But the group never claimed the attack, and neither the assassin nor the organisers had ever been found, with only suspected accomplices detained.
'We don't know anything'
Relatives of the slain politician, who at the time directly blamed Ennahda for the attack, were planning a press conference on Thursday and a candlelit vigil in central Tunis.
Speaking before the police raid on Monday, Belaid's widow Basma Khalfaoui accused Ennahda of hiding key documents in the murder inquiry and said she was expecting strong measures from a government of independents that replaced the Islamist-led administration late last month.
"We don't know anything (about what really happened). All scenarios are possible," she told AFP.
Activists have also called for a demonstration on Saturday, to mark the anniversary of Belaid's burial, when a general strike brought Tunisia to a standstill and tens of thousands turned out to pay homage to him.
Belaid's murder was followed by an intensification of violence between security forces and jihadist groups, with some 20 soldiers and police killed last year.
The opposition seized upon his assassination as proof that Ennahda had failed to contain militant Islamist groups suppressed under veteran strongman Zine El Abidine Ben Ali, who was ousted in the 2011 uprising.
Ennahda's then prime minister Hamadi Jebali tried to form a cabinet of technocrats in a bid to end the crisis, but failed to do so in the face of opposition from his party and finally resigned.

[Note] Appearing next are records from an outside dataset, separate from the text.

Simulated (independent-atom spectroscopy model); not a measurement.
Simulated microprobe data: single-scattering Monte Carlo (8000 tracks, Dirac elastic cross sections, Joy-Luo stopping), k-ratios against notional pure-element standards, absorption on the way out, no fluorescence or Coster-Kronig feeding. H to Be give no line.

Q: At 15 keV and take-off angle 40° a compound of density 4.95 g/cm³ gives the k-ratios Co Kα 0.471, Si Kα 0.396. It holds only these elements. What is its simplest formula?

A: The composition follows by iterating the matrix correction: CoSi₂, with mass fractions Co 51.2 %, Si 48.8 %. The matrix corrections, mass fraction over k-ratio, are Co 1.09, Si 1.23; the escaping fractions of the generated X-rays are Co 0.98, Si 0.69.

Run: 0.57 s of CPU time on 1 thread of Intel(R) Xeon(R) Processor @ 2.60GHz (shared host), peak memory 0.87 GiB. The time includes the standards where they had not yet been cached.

Opposition parties were furious at the appointment of another Islamist, Ali Larayedh, to replace Jebali, a choice that deepened political divisions, especially after the assassination on July 25 of opposition MP Mohamed Brahmi, also by suspected jihadists.
Ennahda, which won Tunisia's first free elections in October 2011, continued to insist on its right to lead the coalition government.
But last month, under a hard-won agreement to end the political turmoil, it finally ceded power to the government of technocrats headed by premier Mehdi Jomaa and tasked with leading the country to fresh elections.